“NOW’s” Day Off Outrage More Of A Whine
By WILLIAM H. MARSHNER
THE WANDERER
May 22, 1975
WASHINGTON, D.C. — Members of the National Organization for Women (NOW), the Americans United for the Separation of Church and State, and the so-called Catholics for a Free Choice staged a three-hour protest march in front of the residence of the Apostolic Delegate, Archbishop Jean Jadot, on Sunday, May 11th — Mother’s Day.
The purpose of the march was to celebrate a mother’s legal right to kill her unborn children and to attack the Roman Catholic Church for its alleged role in seeking to restrict this “right.”
Billed as a “National Day of Outrage,” the march had been planned since October of last year, according to NOW spokesperson Jeanne Clark. Ms. Clark strongly denied that the march had been organized as a response to the recent pastoral letter of San Diego’s Bishop Maher. “No, Maher was reacting to us,” she said. Ms. Clark served as Eastern regional mobilization coordinator for the march.

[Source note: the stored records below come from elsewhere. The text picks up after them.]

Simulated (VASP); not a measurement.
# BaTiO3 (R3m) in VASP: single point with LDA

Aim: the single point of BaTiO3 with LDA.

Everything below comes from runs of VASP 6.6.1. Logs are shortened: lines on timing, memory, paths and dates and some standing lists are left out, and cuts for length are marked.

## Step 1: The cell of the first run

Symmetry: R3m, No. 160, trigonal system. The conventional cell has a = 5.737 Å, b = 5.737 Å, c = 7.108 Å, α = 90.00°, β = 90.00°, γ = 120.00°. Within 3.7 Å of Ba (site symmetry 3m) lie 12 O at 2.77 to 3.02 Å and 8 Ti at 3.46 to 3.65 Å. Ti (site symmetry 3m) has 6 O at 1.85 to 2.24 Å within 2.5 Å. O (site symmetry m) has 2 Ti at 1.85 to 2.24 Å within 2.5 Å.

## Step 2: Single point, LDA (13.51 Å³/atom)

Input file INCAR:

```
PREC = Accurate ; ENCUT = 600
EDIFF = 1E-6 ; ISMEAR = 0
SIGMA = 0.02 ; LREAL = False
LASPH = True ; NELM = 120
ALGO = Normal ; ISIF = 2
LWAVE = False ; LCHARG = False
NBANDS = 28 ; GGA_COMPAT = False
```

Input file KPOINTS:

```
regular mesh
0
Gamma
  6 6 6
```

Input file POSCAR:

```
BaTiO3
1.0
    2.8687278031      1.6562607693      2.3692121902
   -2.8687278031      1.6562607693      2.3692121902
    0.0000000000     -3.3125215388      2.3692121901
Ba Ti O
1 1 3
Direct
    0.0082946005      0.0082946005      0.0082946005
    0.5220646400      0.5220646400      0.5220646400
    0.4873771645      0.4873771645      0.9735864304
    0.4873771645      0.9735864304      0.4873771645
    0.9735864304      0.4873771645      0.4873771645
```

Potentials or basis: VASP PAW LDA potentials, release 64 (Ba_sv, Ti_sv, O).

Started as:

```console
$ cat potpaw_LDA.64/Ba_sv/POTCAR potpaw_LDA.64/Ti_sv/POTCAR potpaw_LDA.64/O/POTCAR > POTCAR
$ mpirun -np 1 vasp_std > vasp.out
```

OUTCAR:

In other words, the “Day of Outrage” was designed as NOW‘s answer to the Jan. 22nd March for Life, which has been successfully held by right-to-life groups for the last two years. In light of that comparison, the May 11th protest appears to have been a dismal failure indeed. The D.C. metropolitan police official crowd estimate placed the number of marchers at between 600 and 800. The march organizers themselves claimed only about 2,000. By contrast, the 1975 March for Life drew close to 40,000 people.
Perhaps more people are attracted by red roses than by bloody coat hangers. For, with astonishingly poor taste, the “Day of Outrage” organizers chose the bloody coat hanger as the symbol for their march. Large, white buttons had been manufactured bearing this device in black, dripping red at one end. Most of the marchers wore this button along with others such as “BEAT THE FETUS FETISHISTS.” In another maladroit move, the organizers had encouraged people to wear black shirts (supposedly in mourning for women killed by quack abortionists), despite the Fascist connotations.
Mourning for women “martyred” by quacks was supposed to be a major theme of this demonstration, but it disappeared in the marcher’s predominant attitude of spiteful hilarity. “Two-four-six- eight, separate the Church and State!” “Eight-six-four-two, the Pope can’t tell us what to do!” squealed the overwhelmingly female crowd in a tone of distinctly adolescent defiance like parochial schoolgirls who have ganged up to break the no smoking rule in chapel. These and other chants were kept going by cheerleaders (no less), middle-aged women doing rock’em, sock’em routines they must have learned at high school pep rallies. Most of the marchers appeared to be in their late 20s or early 30s. Only a handful were Black. There were very few men.
The homemade signs stressed two themes consistently: sex and the un-American nature of the Roman Catholic Church. Often the two themes were combined in the form of indecent suggestions about the Holy Father. Sometimes the message was purely nativist, as in the sign which said, “The Papacy is in contempt of the Supreme Court.”
Early in April, a counterdemonstration had been planned by Catholic lay people loyal to the Church from several Eastern States. This was to be a show of loyalty to the hierarchy and appreciation for the pro-life stand of the clergy. The plan was cancelled abruptly, however, when the organizers were informed by Fr. Richard Pates, an aide to the Apostolic Delegate, that Archbishop Jadot was firmly opposed to any counteraction. The Archbishop made no comment on the “Day of Outrage” and granted no interviews either to the protestors or to the media.